Langer the ancient philosopher
Banned from Bollywood
There was a time in the recent past when cricketers' off-season pursuits attracted no more than a sympathetic nod. The ridiculously talented played football (Denis Compton), others gave their home grounds a lick of paint (Andrew Caddick). Some even mined coal and tin (Dickie Bird, probably), but the modern player has more important things on his mind: namely fame and fast cash. Saj Mahmood and a host of others have been lured by Bollywood's billions and are to appear in a film called Victory. Counties swooned over their new-found Brad Pitts, proclaiming each of them is to "star" in this epic masterpiece. "I don't have a big role in the movie," Mahmood modestly admitted. "I play myself and bowl - that can't be too difficult to do!" Well, steady on, Saj.
Mahmood was to be joined by three New Zealanders, Nathan Astle, Daryl Tuffey and Craig McMillan, but their film careers are on hold after their roles were cut after the autocratic BCCI objected due to their involvement in the Indian Cricket League. "To me it's a bit farcical, really; they're just being silly," Astle said. "It is out-and-out wrong." The trio will lose an estimated $40,000, but surely, retaining their dignity is worth its weight in gold.
Roy Roy Roy your boat
In an era where Australians are untouchable on the field, the news of Andrew Symonds' recent verbal gaffe comes as a pleasant surprise. Symonds, or Roy as he is known by his team-mates, is no stranger to the verbal banana skin and, according to the Age, produced a corker last week. Reading an article on relationship breakdowns in a women's magazine, Symonds exclaimed to his colleagues: "What a stupid question: 'When was the last time you had a row with your partner?"' After his team-mates picked themselves up from the floor, it was explained to Symonds that the question referred to an argument, not the boating activity.
Clarke does a Beckham
Is there anything quite as lily-livered as a sportsman wearing a tattoo of a foreign, mystical motif in a language he doesn't understand? The answer, for those still wondering, is a palpable no, and yet they're all at it these days. David Beckham kicked things off - his arm is basically a testing ground for blind artists the world over - with such sickly, sanctimonious claptrap as "Let them hate (me) as long as they fear (me) (sic)", "Perfectio In Spiritu" and "Ut Amem et Foveam". Michael Clarke is the latest cricketer to proclaim his spiritual side with the following desultory Arabic, that apparently reads: "The pain of discipline is nothing like the pain of disappointment." But which ancient philosopher - which wizened, grey-bearded owl - whispered this pearl? Clarke's former team-mate, Justin Langer.

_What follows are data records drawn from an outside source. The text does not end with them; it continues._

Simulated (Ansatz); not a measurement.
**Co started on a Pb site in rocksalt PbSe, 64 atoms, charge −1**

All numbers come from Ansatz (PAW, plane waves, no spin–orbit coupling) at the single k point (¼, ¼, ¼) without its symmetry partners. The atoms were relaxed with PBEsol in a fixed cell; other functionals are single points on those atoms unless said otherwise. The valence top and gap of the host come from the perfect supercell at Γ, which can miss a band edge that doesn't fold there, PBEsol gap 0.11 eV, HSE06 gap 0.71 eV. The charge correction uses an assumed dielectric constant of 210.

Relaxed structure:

Martyn confounds the media again
"Damien Martyn has done a lot since quitting cricket 384 days ago. The problem is getting him to tell you about it," screams the opening paragraph in Australia's Herald Sun. Australia are obsessed with Martyn, but not solely for his decision to retire during the last Ashes series. No, they're more interested in his choice to remain silent and live a rather suburban existence away from the media's glare. Hounding his friends and former team-mates, the media are gaining absolutely no ground. Martyn 1, media 0.
Boycott's mum smacks Rawl Lewis
Listening to Geoff Boycott commentate is one of life's genuine pleasures, and he was in terrific form in Cape Town for South Africa's seven-wicket win over West Indies. In the dying moments of the game, as West Indies' bowlers rather lost the plot, Boycott's old favourites - his mother, his mother's pinny, and the catering trolley - were all wheeled out in a five-minute burst of brilliance. "You'd think this were a charity game! A benefit match!" he screeched, as Rawl Lewis turned his arm over. "My mum wouldn't worry about this bowling." But would she read Lewis's googly, Geoff? "Read it?" Boycott asked. "Read it? She'd run down the pitch before he'd bowl it. She'd be working in the kitchen with her pinny on and smack it!"
Symonds is gagged; newspaper gaffes
Sydney's Daily Telegraph ran a holding piece on Sunday, informing its readers that Symonds' regular column will not be ghosted in light of his gagging by Cricket Australia. Which was nice of them. How unfortunate, though, that an advert on the right-hand-side should show a primate in an advert for Sydney's Zoo...
Bucknor's big bucks
Steve Bucknor is in the eye of an almighty storm, following a spate of contentious (and truly horrific) decisions made by him and his colleague, Mark Benson, in the Sydney Test. The pair were brilliantly nicknamed "Benson and Edges" by one Australian tabloid. However, it's a great shame that one of the most respected figures in cricket should be ending his career (one presumes retirement isn't far off) in such controversy, and further highlights the need for younger eyes and ears in the fierce intensity of a modern Test match.
Bucknor, 61, is absolutely raking in the cash in his autumn years, though: it was revealed on Saturday that in the past 12 months he earned $120,000 - the flat rate paid to Elite umpires. That equates to a finger-raising $440/hour for his on-field duties, in a year that has seen him embroiled in controversy after controversy. These include the cock-up of the World Cup final, which led to his suspension; forgetting to fill in his visa, preventing him from officiating in the first Test between Australia and Sri Lanka; his howling decision not to give Symonds out on 30 to a regulation caught-behind, and a few others. Time to retire gracefully, Steve, with dignity intact.